Monika Staab was recently appointed the new coach of the Saudi women’s national football team, the Saudi Arabian Football Federation announced on Wednesday.
Staab will be tasked with coaching the newly established women’s national team just under a year after the establishment of the Saudi Women’s Football League, which is expected to start its second season in November.
A pioneer in the development of women’s football, the 62-year-old German sports icon had a playing career that saw her represent Kickers Offenbach (1970-1977) and NSG Oberst Schiel in Germany.
Staab also laced her boots for Queens Park Rangers, Paris Saint Germain and Southampton, among others in the late 1970s and early 1980s.
After her retirement in 1992, she coached SG Praunheim, her last playing club, for six years, before moving to Bundesliga club FFC Frankfurt, where she won the 2002 UEFA Women’s Cup (now the UEFA Women’s Champions League), four league titles and five German Cups.
She was appointed coach of Bahrain’s women’s national team in 2007, and in 2013-14, of the Qatari national team.
She has been living in Gambia since late autumn 2018, where she has been running the German Gambian Football Project, which aims to improve the structure of women’s football in the African country.
The initiative was created by the German Foreign Office and the German Olympic Sports Confederation.

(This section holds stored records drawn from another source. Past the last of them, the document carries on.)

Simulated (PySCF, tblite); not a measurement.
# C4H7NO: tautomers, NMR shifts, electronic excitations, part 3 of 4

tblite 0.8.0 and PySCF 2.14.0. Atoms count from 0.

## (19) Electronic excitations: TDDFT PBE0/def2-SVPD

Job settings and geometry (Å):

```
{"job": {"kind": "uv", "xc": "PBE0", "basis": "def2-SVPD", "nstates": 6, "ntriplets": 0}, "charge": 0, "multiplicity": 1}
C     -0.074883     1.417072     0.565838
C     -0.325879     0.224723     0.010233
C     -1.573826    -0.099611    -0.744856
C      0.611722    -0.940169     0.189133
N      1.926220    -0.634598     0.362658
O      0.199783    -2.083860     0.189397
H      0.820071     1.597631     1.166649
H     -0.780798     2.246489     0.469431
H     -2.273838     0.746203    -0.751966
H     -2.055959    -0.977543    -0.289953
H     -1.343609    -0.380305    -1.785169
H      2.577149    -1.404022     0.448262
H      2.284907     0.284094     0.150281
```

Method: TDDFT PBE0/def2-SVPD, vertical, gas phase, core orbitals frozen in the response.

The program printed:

The veteran coach has been to around 80 countries so far. In contrast to the average globetrotter, however, she has a very clear idea about her ultimate objective: To help women’s and girls’ football develop across the world.
“I have won trophies in the past, but development is something very important to me. Helping girls develop, in terms of their personality as well, is unbelievably important for me. I have realized that I prefer doing that to focusing on going to a World Cup,” she told FIFA.com.